Empresas y finanzas

Japan keeps intervention option open to curb yen

By Leika Kihara and Tetsushi Kajimoto

TOKYO (Reuters) - Japan is not ruling out market intervention to curb the yen's rise, government sources said on Wednesday, sending the strongest signal yet that the currency's march toward all-time highs may spur Tokyo into action.

In the past weeks, Japanese officials have repeatedly tried to talk the yen down out of concern that it will trip up an export-driven recovery, but markets doubted they would risk going solo and all but ruled out a coordinated intervention.

Government sources told Reuters, however, intervention was possible and one said acting alone was always an option, echoing an earlier report in the Nikkei newspaper.

Still, investors remained skeptical whether intervention alone would do much to stem a rise that took the yen to a 15-year high against the dollar and a nine-year peak against the euro on Tuesday, battering the stock market.

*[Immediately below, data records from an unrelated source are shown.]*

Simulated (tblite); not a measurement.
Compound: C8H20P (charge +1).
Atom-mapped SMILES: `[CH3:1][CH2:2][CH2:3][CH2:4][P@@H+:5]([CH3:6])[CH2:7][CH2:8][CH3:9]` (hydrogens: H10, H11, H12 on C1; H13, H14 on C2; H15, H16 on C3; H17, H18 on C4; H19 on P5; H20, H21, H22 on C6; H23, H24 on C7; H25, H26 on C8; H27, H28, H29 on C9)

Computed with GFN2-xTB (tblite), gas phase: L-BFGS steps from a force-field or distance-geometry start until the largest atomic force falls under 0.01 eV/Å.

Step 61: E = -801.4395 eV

Tokyo shares are sensitive to the yen's moves given that several heavyweights are major exporters such as Toyota, Honda or Sony.

"Even if we see a short-term bounce in dollar-yen, I still think the risk is that we head lower before all is said and done," Robert Rennie, chief currency strategist at Westpac Bank in Sydney told Reuters Insider.

Finance Minister Yoshihiko Noda sharpened his rhetoric, telling reporters he would respond appropriately as needed, an expression he has not used before in his efforts to curb the rally that threatens to make Japanese goods less competitive and eats into exporters profits.

Noda later met Prime Minister Naoto Kan and other ministers, but said he had received no specific instructions on the currency.

The sharp yen rise and resulting declines in the Nikkei average have made it more likely that the Bank of Japan will further ease monetary policy before its scheduled rate review on September 6-7, sources told Reuters.

The Nikkei closed down 1.7 percent on Wednesday, its lowest in 16 months.

Speculators doubt the Bank of Japan is ready for drastic steps. "If they really want to do something on the yen ... they have to create inflation expectations," said Martin Schulz, a senior economist at Fujitsu Research Institute.

"But I don't think the BOJ would go in that direction."

Speculators held a net long position in the yen of 49,969 contracts in the week ended August 17, data from the Commodity Futures Trading Commission showed. That was down slightly from the previous week but still marked a shift compared with early June, when speculators had held a net short position in the yen.

TOUGHER TALK, PARTY DISARRAY

The yen has risen nearly 10 percent against the dollar so far this year, with the U.S. currency weighed down by doubts about the U.S. recovery and falling Treasury yields, along with other global factors that Tokyo has little power to influence.

The Nikkei newspaper said Japan's finance ministry would consider intervening unilaterally if the yen rose at a pace of several yen to the dollar in a single day.

The dollar sank as low as 83.58 yen at one point on Tuesday but rose to 84.32 yen on Wednesday, helped by the Nikkei report. The euro fell as much as 2.2 percent to 105.44 yen on Tuesday. It was around 106.62 yen on Wednesday.

Seeming disarray in the novice ruling Democratic Party as speculation simmers that Kan may face a challenge in a September 14 party leadership vote is adding to a perception that policymakers will not act decisively.

The Democratic-led government, which took power for the first time just a year ago, is working on steps to help the economy without further inflating a huge public debt, but the content might shift after the party vote.

Japan has not intervened in the currency market since March 2004, when it ended a 15-month 35 trillion yen ($415.9 billion) selling spree aimed at preventing a strong yen from killing an economic recovery.

Annual growth in Japan's exports slowed less than expected in July, finance ministry data showed on Wednesday, due to a pickup in shipments to the United States and Europe.

Yet economists expect export growth to slow in the coming months due to signs the global economic recovery is faltering.

BOJ LINES UP OPTIONS

Japanese companies have become more resilient to yen strength and enjoyed a sharp jump in profits for the April-June quarter, but every 1 yen rise against the dollar will trim recurring profit at major manufacturers by 0.9 percent this fiscal year, according to an estimate by Nomura Securities.

Tokyo will probably have difficulty convincing its U.S. and European counterparts to jointly step into the markets, given that a weakening of their currencies is helping their exports.

Noda declined to comment on talk he might meet U.S. Treasury Secretary Timothy Geithner, as did a U.S. Treasury official.

Markets have speculated for weeks that rather than intervening on its own, Japan would opt for monetary easing. The most likely scenario is for the BOJ to increase the size or extend the duration of a short-term fund supply scheme put in place in December, sources familiar with the matter say.